I'd like to write a simple linux CLI application that can take 2 video sources (1 of a presenter talking and 1 with their slides and no audio) and merge them.
I'd like the entire output video to be the two original videos, side by side. Failing that, my second best option would be a "picture in picture" style video, with the presenter in a small frame in the corner.
From a few hours research, GStreamer looks like it might be able to do this. Can anyone confirm it before I spend more time trying it out?
If it can't, are there other APIs out there that I might be able to use?

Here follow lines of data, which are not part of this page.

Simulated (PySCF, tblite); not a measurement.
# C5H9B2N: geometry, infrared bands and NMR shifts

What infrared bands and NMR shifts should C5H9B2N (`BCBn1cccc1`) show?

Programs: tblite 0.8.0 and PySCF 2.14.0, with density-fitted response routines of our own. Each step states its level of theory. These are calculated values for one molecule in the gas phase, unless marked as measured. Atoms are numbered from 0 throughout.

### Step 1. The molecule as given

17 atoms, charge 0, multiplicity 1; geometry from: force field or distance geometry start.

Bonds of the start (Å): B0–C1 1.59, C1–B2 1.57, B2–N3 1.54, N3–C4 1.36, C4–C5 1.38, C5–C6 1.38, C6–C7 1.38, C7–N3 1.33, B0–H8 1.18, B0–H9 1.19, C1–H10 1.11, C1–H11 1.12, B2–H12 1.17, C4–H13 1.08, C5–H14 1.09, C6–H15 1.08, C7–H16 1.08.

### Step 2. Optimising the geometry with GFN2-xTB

Here is a simple (working) setup using gst-launch (install the gstreamer-tools package on Ubuntu/Debian):
gst-launch v4l2src device=/dev/video1 ! videoscale ! ffmpegcolorspace ! video/x-raw-yuv, width=640, height=480 ! videobox border-alpha=0 left=-640 ! videomixer name=mix ! ffmpegcolorspace ! xvimagesink v4l2src ! videoscale ! ffmpegcolorspace ! video/x-raw-yuv, width=640, height=480 ! videobox right=-640 ! mix.
This basically reads two videos using video 4 linux 2, one from the default device and another stream from /dev/video1. You might want to change that if your setup is different.
The first part (non-bold) is responsible for reading the video from the capture device, negotiating a size and colorspace (videoscale ! ffmpegcolorspace), forcing a specific video format (video/x-raw-yuv, width=640, height=480), adding 640 transparent pixels to the left (thereby moving the picture to the right) and creating a videomixer with the name "mix". Finally it auto-negotiates the colorspace again and displays the result using a XVideo window.
The second part (in bold) reads the second video stream (from the default capture device, add device=/dev/videoX to choose a different device), then does the same colorspace, size negotiation and video format selection as for the first stream, then moves the video 640 pixels to the left and feeds the result to the element named mix (our video mixer). The dot at the end is required and instructs gstreamer to search for an existing element named "mix" instead of looking for a filter.
You could replace v4l2src device=/dev/video1 with filesrc location=video.avi ! decodebin to get the input from a video file.
Replace xvimagesink with jpegenc ! avimux ! filesink location=out.avi to write the result to a video file.
It turns out gstreamer can merge two videos, placing them side by side into an output video using the videomixer filter.
A basic pipeline that takes two input files, scales them to be the same size, then merges them and encodes them into a theora video might look like this:
filesrc -> decodebin -> ffmpegcolourspace -> videoscale -> videobox -> videorate
\
filesrc -> decodebin -> ffmpegcolourspace -> videoscale -> videorate -> videomixer -> ffmpegcolourspace -> theoraenc -> oggmux -> filesink
How you implement this pipeline depends on the language. I prototyped with the Ruby bindings, and it works really well.
AviSynth comes to my mind. I’ve used it many years ago under Windows and it’s pretty good at arbitrary post-processing. AviSynth v3 is supposed to run natively under Linux but is still far from ready. There are tools to run previous version with Wine, though.
MEncoder can do that natively on linux. You can fork their code, or invoke the binary.